Reading is key to developing your understandings of what makes good academic writing. Anthropologist Ruth Behar (2020) suggests that academic writers shouldn’t stop at the classic texts in their discipline, but also read other genres. She says
We need to read poetry to understand silences and pauses. To challenge the oppression of punctuation. To learn how to make words sing. To liberate ourselves from chalky paragraphs.
We need to read fiction to learn how to tell a story with conflict, drama and suspense. To tell a story that leaves us breathless.
We need to read memoir to learn how to write meaningfully about our own experiences.
Children’s books should be on our shelves, to keep our souls full of wonder. (p. 48)

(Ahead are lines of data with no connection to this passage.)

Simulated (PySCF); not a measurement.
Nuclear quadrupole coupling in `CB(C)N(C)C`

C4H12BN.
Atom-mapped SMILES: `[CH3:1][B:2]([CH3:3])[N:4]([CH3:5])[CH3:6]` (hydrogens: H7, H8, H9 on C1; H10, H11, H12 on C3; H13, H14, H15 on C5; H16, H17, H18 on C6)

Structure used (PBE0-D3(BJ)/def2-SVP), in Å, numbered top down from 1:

If you are in the middle of revising a draft, or coming to the end of a big text you won’t want to stop right now to read. But now might be the very time that you need to step back. It is always worth considering taking a little time out to refresh your take on academic writing. Through using reading.
You might find it interesting to experiment with a structured approach to using reading for writing. Here are four reading-based strategies to refresh ideas. Four to begin with. Adapt them, invent your own.
(1) Take an extract of published writing from your field, perhaps a classic that is generally understood as good writing. Rewrite it. Now compare your version with the original. What is textually different about the two? Does this help you to see what to do in your rewriting? (adapted from Narayan, 2012)
(2) Take a published text that you consider to be in need of some rewriting. And rewrite it. What was it that concerned you? Are there things like these to change in your own draft?
(3) Find a few texts that challenge the dominant modes of writing in your field. What do they do differently? Can you incorporate any of these differences into your writing?
(4) Find a published text that is something like yours. Read it slowly looking at the writing. What mood does the writer create? How does the writer manage the pace of their narrative? How do they use sentence structure and length to convey rhythm? If there is direct speech used, how is it introduced and incorporated? What metaphors are used? Are there novel categorisations? How did the writer manage their tenses? Where, how and why did they use adjectives and adverbs and to what effect? What kind of punctuation did they use?
Some simple ways to generate new possibilities for your own writing. Via reading.